SEAI: Deap targets aren’t only way to meet Part L

SEAI: Deap targets aren’t only way to meet Part L

Specifications for new homes which fall short of energy performance targets in the Dwelling Energy Assessment Procedure software may nonetheless comply with Part L of the Irish Building Regulations, the Sustainable Energy Authority of Ireland has said. This is potentially a significant development for passive house, a proven ultra low energy building strategy which is often undermined by the relatively crude assumptions in the Irish regulatory guidance and Deap software.

Responding to questions from Passive House Plus, SEAI’s CEO Dr Brian Motherway said: “SEAI does not claim that achieving a certain outcome in Deap is the only acceptable or appropriate way of demonstrating full compliance with Part L of the building regulations.”

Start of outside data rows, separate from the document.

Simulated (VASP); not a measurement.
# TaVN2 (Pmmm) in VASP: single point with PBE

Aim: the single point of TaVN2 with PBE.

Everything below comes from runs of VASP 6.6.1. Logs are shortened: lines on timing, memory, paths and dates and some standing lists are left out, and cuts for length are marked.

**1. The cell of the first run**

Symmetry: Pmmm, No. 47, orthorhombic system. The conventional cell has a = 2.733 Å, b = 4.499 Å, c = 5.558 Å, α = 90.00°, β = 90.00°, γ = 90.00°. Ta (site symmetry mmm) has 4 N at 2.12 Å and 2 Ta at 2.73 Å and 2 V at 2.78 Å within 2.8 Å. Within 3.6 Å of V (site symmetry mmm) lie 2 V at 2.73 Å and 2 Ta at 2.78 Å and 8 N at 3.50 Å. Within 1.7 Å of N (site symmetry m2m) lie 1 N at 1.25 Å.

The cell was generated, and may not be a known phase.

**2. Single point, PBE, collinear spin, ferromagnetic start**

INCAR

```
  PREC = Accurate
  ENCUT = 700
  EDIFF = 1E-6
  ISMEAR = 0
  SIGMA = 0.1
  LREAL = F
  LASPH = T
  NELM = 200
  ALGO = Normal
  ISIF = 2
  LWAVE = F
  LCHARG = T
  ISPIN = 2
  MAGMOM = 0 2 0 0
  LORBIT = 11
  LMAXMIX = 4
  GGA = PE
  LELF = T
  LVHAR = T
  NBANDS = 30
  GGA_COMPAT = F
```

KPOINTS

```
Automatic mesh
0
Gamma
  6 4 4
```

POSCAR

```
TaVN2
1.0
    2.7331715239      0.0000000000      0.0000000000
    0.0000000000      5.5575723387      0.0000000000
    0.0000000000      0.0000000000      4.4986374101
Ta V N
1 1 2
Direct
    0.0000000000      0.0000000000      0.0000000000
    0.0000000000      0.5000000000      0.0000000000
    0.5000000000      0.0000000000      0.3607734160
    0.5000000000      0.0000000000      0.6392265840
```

Motherway’s comments – revealed in more detail below – add further weight to the case for passive house as an alternative method of compliance with Part L made by leading EU law & sustainable energy law expert Philip Lee in issue nine of Passive House Plus (Irish edition). As Lee explains, the legal obligation is to comply with Part L itself rather than the technical guidance documents, which don’t have the force of law. Part L consists of a few paragraphs, including a requirement to design new homes to reduce the primary energy demand and associated carbon emissions in so far as is “reasonably practicable” – using Deap to calculate both energy demand and carbon emissions – while generating a “reasonable proportion” of energy from renewable sources.

Writing in Passive House Plus, Philip Lee posited a passive house with a reasonably sized renewable energy system as an alternative method of meeting Part L, while noting that Part L itself needs to be updated to avoid breaching EU law by specifying a minimum level of renewable energy in the regulation itself – rather than in the non-binding guidance document – due to a requirement of article 13(4) the RES Directive which kicked in at the end of the year.

The targets in Deap – incorrectly viewed by many in the industry as mandatory for Part L compliance – include some but not all of the backstop targets set out in Technical Guidance Document L, namely the renewable energy generation targets of 10 kWh/m2/yr thermal energy or 4 kWh/m2/yr electrical, backstop U-values for all of the dwelling’s main elements and overall energy efficiency and carbon emissions targets, respectively called maximum permitted energy performance coefficients (MPEPCs) and maximum permitted carbon performance coefficients (MPCPCs). Other key TGD L targets such as airtightness test results, thermal bridging factors and boiler efficiency are omitted.

According to Brian Motherway: “Deap is the calculation methodology specified by Regulation L3(a) to calculate primary energy consumption and carbon dioxide emissions. As it is specified by the Regulation, and not the Technical Guidance Document, for the purpose of calculating primary energy and CO2 emissions, it is not subject to article 7(3). The EPC and CPC must be calculated in Deap. Other parameters specified in the TGD L can be demonstrated through alternative approaches if deemed appropriate by the designer / assigned certifier.”

Philip Lee has explained to Passive House Plus that while complying with L3(A) requires the use of Deap to calculate the dwelling’s EPC and CPC, this doesn’t mean in the case of a demonstrably low energy building such as a passive house that the dwelling must meet the maximum permitted EPC and CPC targets of 0.4 and 0.46 respectively in TGD L, on the basis that it can be demonstrated that the dwelling has reduced energy demand and carbon emissions in so far as is “reasonably practicable”.

Responding to questions from Passive House Plus that the wording in Deap may falsely lead the industry to view that hitting targets from TGD L is required to comply with Part L, Brian Motherway drew a dinstinction between conformance and compliance.

“The report in question is described as a "conformance" report and not a "compliance" report.” he said. “The conformance report can assist designers in achieving compliance without the necessity for multiple checks. However the issuing of a conformance report in Deap does not prevent a designer/ builder / owner / certifier from adopting alternative approaches to those described in the TGD L provided that the relevant requirements of the Regulations are complied with. The report specifically refers to TGD L at the top of the page you cite. Responsibility for compliance with Building Regulations rests with the owner, designer, assigned certifier and builder. The Local Authority is responsible for enforcement.

“The conformance report was originally developed for, and in consultation with, DECLG. We have discussed this matter with DECLG officials, who have confirmed their agreement with the points set out above. Notwithstanding this, if it is the case that there is any confusion in the market with reference to the language used in Deap, I am open to addressing this confusion either in the generality or specifically in the formal review of Deap which as you know is scheduled to take place in 2015, while again noting that SEAI does not determine what constitutes compliance with the regulations. SEAI is keen to ensure clarity around these issues for all stakeholders.”